Thereafter, he says he became more and more involved in the child’s care and, because he ran his business from the parties’ home, he was always available to care for her. He says that until X turned four, he and the mother provided relatively equal care for her, but from the age of four years onwards, he became more responsible for seeing to X’s day-to-day needs.
The father resolutely refutes any suggestion that he was controlling of the mother’s finances or was otherwise denigrating or coercive of her. Rather, he would say that the relationship between the parties was, to use his expression, “quite normal”, but one in which the parties did have occasional arguments, as most couples do.

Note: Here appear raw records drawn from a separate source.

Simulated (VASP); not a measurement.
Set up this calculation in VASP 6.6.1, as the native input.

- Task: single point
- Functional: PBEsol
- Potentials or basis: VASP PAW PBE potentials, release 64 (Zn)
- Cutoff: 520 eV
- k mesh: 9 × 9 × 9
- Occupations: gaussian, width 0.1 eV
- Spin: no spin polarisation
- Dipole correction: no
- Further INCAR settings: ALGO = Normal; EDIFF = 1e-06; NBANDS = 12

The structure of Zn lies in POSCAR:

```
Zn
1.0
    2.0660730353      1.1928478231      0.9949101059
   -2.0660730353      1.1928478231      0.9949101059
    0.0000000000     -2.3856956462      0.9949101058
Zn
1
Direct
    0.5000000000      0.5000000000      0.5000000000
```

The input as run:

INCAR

He would assert, I think, that there is no evidence whatsoever of any physical violence between the parties and, certainly, no indication whatsoever that the child herself has been exposed to any significant, actual, physical violence. It is his case that the mother’s attitude towards him began to change late last year and he had her suspicions that she was involved with someone else.
Today, the mother has reiterated her position that the way forward in this matter is for there to be a process of professionally supervised time between father and child. However, I am informed by Ms Dickson that the waiting time for a slot at the (omitted) Children's Contact Centre is somewhere in the vicinity of three months. If that is right, and I have no reason to think it is not, that would mean a slot for the parties will only become available in October of this year.
As I say, it is common ground between the parties that the father has not engaged with the child, in any way whatsoever, since April of this year. So that would mean a period of time of approximately six months will potentially have passed between when the father last saw X and when the professional supervision can begin. That is a very significant period of time for a child of X’s age.
On the last occasion, the matter was in court, which was on 27 June, I recall that the adjournment of the matter, necessitated by the need of the mother to file her formal affidavit material, understandably, precipitated a significant emotional response in all concerned, particularly the father. I accept that Mr Raycliff is desperate to see X.
Fortunately, in these very difficult circumstances, the mother has a subsidiary position. She proposes that the father have some daytime contact with the child on either Saturday or Sunday. She proposes that the time take place at the home of a person by the name of Ms F. Ms F is a friend of the father and is also a person known to the mother.
Whether the mother regards her as a friend, I am not sure, but the mother concedes that she contacted Ms F, when she was wanting to raise some of her concerns, about the state of the parties’ marriage, with another person and seek some advice about what she should do. So I presume she has some trust in Ms F.
Ms F has provided an affidavit for the court, which has been filed on before of the father. It would seem to be the case that she has prepared this herself, although, I cannot be certain about that. The affidavit is addressed “To whom it may concern.”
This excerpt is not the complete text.